Goal: Set an intention for your language
Note: Focus on your reasons for wanting to create this language. This will be your guiding force throughout the year.
Tip: Write your goal in a place where you can see it and refer to it often as you work on your language.
Work focus: Organize/Plan/Structure
All too often, when we set out to create a language, we jump right into the language itself. We are so excited to start crafting the language that we open a document or a notebook and start listing features or otherwise drafting a shape that the language will take. While there isn’t anything inherently wrong with being so excited about a language that you jump right into the work, it is better to first take a step back and ask yourself, “Why? Why am I creating this language?” Having a goal for a language provides a context for it and its future features. It provides a reason for you to keep coming back to the language even when the language creation process gets to the sloggier bits—those moments when you feel like you’ve run out of ideas or when you just don’t want to tackle a particular grammatical feature. Those moments when you want to put the language in a drawer and move on to other things. If you intentionally set a goal for the language and yourself as a conlanger, it makes it a little bit easier and more meaningful to stick with the project, to move past the ruts.
A goal for the creating the language can be a driving force. Sometimes you may have a very specific linguistic goal for creating a language. These goals might be intended to expand your conlanging horizons. Maybe you want to use this year to create a language that has noun classes so you can explore how those might work in a system you create. Or maybe you want to push yourself to create a strict CV-structure language to play with a particular type of sound. But you don’t have to have any linguistic goals like that.
Your goal may be more personal. Maybe you want to create a language that makes you laugh, that will bring a smile to your face when you review its vocabulary list because its forms are so delightful to you. Maybe your goal is to work through the year to have a workable language because you have never created a language before and want to see what it is all about. Or maybe you are a seasoned conlanger who has lost the spark of joy conlanging used to bring you, and you want to discover it again but need a little push to sit down and create something every day.
Whatever your reasons, know that they are valid. Every reason you have for showing up here, showing up every day, is a valid one. It is yours and yours alone.
I encourage you to sit with this prompt for a while and take the time to isolate a prioritized goal from the swirl of ideas you might be having in this moment. If you are a journaling soul, you can spend time writing your thoughts as they occur to you to whittle them down. If you’re a list-maker, you could list your goals and then order them so you can focus on the first—and most important—goal. Maybe you prefer to draw out cognitive maps. Maybe you don’t like to write during this brainstorming process but instead prefer to give yourself mental space to meditate on it. Or maybe you have someone you can talk through your thoughts with because you need to vocalize them.

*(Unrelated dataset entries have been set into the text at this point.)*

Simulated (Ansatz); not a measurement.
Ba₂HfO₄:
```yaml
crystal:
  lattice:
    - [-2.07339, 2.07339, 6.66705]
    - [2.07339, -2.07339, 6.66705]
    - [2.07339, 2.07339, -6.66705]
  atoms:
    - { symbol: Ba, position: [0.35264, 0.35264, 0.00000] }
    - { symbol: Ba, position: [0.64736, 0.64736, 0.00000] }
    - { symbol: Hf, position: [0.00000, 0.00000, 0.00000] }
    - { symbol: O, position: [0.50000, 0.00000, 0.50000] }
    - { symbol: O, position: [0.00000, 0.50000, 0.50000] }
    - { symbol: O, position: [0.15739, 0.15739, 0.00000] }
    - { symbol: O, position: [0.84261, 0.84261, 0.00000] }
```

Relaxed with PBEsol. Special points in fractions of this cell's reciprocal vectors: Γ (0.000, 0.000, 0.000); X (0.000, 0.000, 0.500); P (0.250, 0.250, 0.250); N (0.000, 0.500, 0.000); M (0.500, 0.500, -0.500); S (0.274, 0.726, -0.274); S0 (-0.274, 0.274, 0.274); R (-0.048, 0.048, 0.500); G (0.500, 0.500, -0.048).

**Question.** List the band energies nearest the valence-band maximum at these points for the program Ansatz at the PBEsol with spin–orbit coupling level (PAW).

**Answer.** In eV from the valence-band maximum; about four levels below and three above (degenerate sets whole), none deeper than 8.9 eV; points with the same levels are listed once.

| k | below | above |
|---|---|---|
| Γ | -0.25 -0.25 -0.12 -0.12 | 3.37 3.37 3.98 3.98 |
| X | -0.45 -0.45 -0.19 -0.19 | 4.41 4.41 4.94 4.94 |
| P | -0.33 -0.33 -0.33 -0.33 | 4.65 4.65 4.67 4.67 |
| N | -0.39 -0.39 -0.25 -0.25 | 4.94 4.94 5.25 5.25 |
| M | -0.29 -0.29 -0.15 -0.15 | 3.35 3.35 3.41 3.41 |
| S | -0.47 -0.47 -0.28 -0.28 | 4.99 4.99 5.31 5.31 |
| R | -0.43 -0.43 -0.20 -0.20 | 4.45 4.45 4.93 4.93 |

Just like your reasons are your own, so is your process. Embrace what process works best for you and identify a singular, most important goal you have in creating this language. Once you have landed on that goal, write it down in a visible place so you can return to it. If you are like me and itching to start a document, notebook, or binder for this yearlong language project, then I encourage you to create a title page that might look something like this:
MyConlang
By [put your preferred conlanging name here!]
Goal: [insert your conlanging goal here]
This title page has three parts to it: a name for your language, which I encourage you to leave as MyConlang or some other generic title for the time being. A language name is an incredibly important step that is often best taken when you have a sense for what the language will be. (There are, of course, times when a conlang name will take hold of you, and you may end up crafting a language structure to support that name.) Whatever placeholder you put there, make it something that you will easily be able to search for and replace later on. Something like MyConlang will likely never be written as a string of characters in your document except as a way to refer to your language. That means, later on, when you decided on a language name, you can simply run a “Find & Replace” search, replacing every instance of MyConlang with the language name you’ve newly minted.
Having your goal printed on your title page serves as a powerful reminder that your goal is even more important than the language features you describe in the document. The goal is your driving force.